The VCs aren't your enemy, even though they're holding the cash you need to get your startup going
There’s a very clear power imbalance when it comes to the relationship between an entrepreneur and a potential investor. You have this super awesome amazing thing that you’re very passionate about and put a lot of work into, and you’re pitching to a skeptical VC. Understandably, the experience might make a founder a little...aggressive. Maybe a tad bloodthirsty?
With so many entrepreneurs vying for Series A funding, it seems like a natural kneejerk response to just try to get as much as you can. But this is the wrong way to approach a potential investor. The reality is that your Series A investors are going to be much more involved in your startup than a Series B or C investor would be. When shopping for a Series A investor, you’re shopping for the perfect fit—for someone who’s going to be on your board for the next seven to ten years.
The Series A relationship was a topic of discussion at Venture Shift on Wednesday night in a panel consisting of Shasta Ventures' Tod Francis, Data Collective's Matt Ocko, Julep's Padma Rao, Ackrell Capital's Ezra Roizen, WIN's Mike Nirel, and moderated by KPMG's Mike McCormick. Matt Ocko of Data Collective had this to say about it:
“I’ve seen an endless profusion of articles advocating a Darwinian approach to raising capital—VCs are greedy and stupid, take them for all they’re worth. As with everything in life, you eventually get out what you put in. If you start out with an adversarial relationship with your seed—unless you’re killing it, and statistically, not everyone kills it—you’ll have an adversarial relationship in your A, and they’ll tell newcomers that maybe you’re tough to work with,” said Ocko, adding: “It’s easy to mythologize and demonize on both sides. Make sure your relationship is thoughtful and productive rather than adversarial. Big wins take 10 years. Google is an eight-year overnight success. Ditto for Facebook.”

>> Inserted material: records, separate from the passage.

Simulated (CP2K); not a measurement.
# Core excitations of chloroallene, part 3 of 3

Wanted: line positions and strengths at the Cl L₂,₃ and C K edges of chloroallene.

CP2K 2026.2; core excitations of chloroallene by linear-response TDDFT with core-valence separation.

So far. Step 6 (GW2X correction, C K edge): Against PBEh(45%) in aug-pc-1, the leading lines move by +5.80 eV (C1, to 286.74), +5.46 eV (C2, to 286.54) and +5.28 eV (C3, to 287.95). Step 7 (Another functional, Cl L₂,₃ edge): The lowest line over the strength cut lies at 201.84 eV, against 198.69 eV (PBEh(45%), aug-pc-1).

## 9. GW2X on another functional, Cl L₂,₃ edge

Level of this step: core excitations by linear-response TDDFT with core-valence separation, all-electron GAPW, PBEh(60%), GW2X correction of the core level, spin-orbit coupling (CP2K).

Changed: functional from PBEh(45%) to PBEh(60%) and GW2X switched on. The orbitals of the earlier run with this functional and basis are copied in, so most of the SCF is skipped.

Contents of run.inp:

Padma Rao of Julep echoed that problem: “for a lot of companies I advise, the entrepreneurs don’t spend a lot of time warming up their investors to get to know them, to build confidence and see if they’re a good fit.”
“You’re building a partnership, and communication and transparency is important,” chimed WIN’s Mike Neril. “Having some type of quarterly communication update is important.”
What makes the Series A unique and why is it so problematic when it comes to getting funding? The reality is that at the Series A point in a startup’s evolution, there still might not be much hard traction or strong results to go on.
“At the Series A stage, there’s still a lot of volatility and lot of risk,” said Padma Rao. “You still have a lot of dependency on their decision making and ability to execute.”
Matt Ocko agreed and explained that at that point, a Series A investment is largely reliant on trust.
“A lot of the A comes back to faith and good will. A baller team is a chip that buys you faith in doing the A, traction is a token of faith in the team regardless of their credentials or lackthereof.”
"The investor isn't your enemy," said Ackrell Capital's Ezra Roizen. "It's the entrepreneur sitting next to you."
So in conclusion: don’t be a jerk about it.